Scientists from Delft University of Technology in the Netherlands have successfully used a giant kite to produce 10 kilowatts of power—enough to provide electricity to 10 family homes. They hope to produce enough to power 100,000 homes through further development of their experiment.

The kite creates energy by pulling on a string attached to a generator. When it reaches maximum altitude, it is reeled in and released into the wind again.

Ken Caldeira, a climate scientist at Stanford University’s Carnegie Institution, says the energy contained in the wind could be 100 times the amount needed by everyone on the planet.

The wind researchers need to access is at high altitudes, however. Standard wind turbines are 80 meters tall, where wind speed is nearly five meters per second. At 800 meters high, an altitude kites could reach, the wind speed is seven meters per second. “It would be virtually impossible to build a standard turbine to take advantage of the wind at 800 meters,” explains The Observer.

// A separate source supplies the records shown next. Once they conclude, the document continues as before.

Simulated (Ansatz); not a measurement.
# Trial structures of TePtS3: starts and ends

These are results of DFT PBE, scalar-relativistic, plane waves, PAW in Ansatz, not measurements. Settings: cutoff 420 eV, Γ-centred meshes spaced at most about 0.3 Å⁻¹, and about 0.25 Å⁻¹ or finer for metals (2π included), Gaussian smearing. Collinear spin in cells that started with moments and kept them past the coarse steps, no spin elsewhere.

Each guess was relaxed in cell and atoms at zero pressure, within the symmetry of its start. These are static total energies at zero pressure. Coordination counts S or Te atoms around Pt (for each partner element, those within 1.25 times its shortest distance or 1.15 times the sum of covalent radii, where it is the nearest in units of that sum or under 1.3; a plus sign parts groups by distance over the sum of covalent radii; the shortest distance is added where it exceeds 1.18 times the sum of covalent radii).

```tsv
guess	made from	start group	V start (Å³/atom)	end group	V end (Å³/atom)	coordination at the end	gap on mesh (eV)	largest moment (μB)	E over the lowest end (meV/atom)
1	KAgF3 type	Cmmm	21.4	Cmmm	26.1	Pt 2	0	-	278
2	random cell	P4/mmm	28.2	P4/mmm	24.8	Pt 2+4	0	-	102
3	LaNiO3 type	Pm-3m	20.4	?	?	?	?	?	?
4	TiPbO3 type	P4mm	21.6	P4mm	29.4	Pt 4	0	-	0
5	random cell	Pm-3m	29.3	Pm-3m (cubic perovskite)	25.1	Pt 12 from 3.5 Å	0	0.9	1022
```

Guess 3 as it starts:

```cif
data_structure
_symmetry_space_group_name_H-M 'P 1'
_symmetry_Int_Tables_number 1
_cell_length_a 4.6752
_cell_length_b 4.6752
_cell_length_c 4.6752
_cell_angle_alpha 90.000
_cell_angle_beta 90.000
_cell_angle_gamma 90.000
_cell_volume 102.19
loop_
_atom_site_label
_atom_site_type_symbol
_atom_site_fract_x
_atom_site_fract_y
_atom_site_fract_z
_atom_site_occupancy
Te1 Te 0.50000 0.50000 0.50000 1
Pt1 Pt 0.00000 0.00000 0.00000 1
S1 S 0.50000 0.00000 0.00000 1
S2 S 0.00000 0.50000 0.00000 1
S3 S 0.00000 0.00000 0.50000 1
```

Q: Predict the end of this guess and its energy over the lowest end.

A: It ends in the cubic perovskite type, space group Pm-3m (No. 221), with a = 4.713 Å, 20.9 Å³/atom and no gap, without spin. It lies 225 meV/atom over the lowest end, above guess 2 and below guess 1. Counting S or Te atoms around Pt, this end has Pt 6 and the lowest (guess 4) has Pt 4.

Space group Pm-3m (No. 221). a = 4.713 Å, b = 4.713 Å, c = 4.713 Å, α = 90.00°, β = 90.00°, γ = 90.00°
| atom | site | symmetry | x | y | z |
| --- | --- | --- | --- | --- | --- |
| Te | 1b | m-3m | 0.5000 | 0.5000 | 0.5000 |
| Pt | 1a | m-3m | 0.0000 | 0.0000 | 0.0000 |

Wind energy has drawn support from big names in the business world. In 2007, Google.org, the philanthropic division of Google, invested in Makani Power Inc., a company testing high-altitude wind extraction technologies. Oil tycoon T. Boone Pickens recently released his plan to lessen U.S. dependence on foreign oil. Pickens’s strategy includes a significant emphasis on wind energy.

Nick Rau, an energy campaigner for Friends of the Earth, said, “We have an abundance of renewable energy and there are a lot of visionary technologies coming along so that, in future, the sky’s the limit.”